From the beginning, the passing was crisp and excellent, so much so that Ray Allen made a point of telling Rondo that the ball was, as he said, “hopping.”
“It was contagious,” Rondo said. “It started when we came out, first play of the game. When guys are moving the ball, we are a great team. We are fun to watch.”
For a team that doesn’t rely on post-ups and isolation sets, particularly with Pierce out, ball movement is an essential ingredient to offensive success. For one night, at least, it was back in vogue.
ALSO RETURNING TO THE GARDEN: EDDIE HOUSE FOR 3
It’s been an under-the-radar development with the Celtics this season, but Eddie House has struggled with his shot almost as much as Ray Allen.
Coming into Wednesday’s game, House was shooting under 40 percent from the field and a shade under 37 percent from 3-point range. He also has seemed to set an unofficial league mark for long two-pointers.
Those aren’t terrible numbers, but they are off compared to last season when House knocked down 3’s at a 44 percent clip. Without a reliable scorer coming off the bench, House’s shooting is a key component for the second unit, and not surprisingly, the second unit has struggled at times this season.

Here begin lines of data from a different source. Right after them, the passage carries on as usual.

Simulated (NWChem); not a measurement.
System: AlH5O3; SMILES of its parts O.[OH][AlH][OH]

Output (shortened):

House finished with 16 points, his best production since dropping 19 against the Suns in a late December blowout. It was only the third time in the last 10 games that House has gone for double figures, and he has had a pair of goose-eggs in the last four.
“Eddie was great,” Rivers said. “He was one shot away from being taken out, too.”
Such is the eternal basketball struggle of Eddie House. His shooting keeps him in the league, and there is no doubt that he plays hard and willingly does whatever Rivers asks him to do. But if his shot isn’t falling, he isn’t playing.
“When Eddie makes shots and he can defend at all for us,” Rivers said, “it allows us to keep him on the floor.”
The Celtics needed House, just as they needed Tony Allen to come up with a huge defensive stop and Rondo to take over the game. That’s how they used to do it, and that’s how they need to do it from here on out.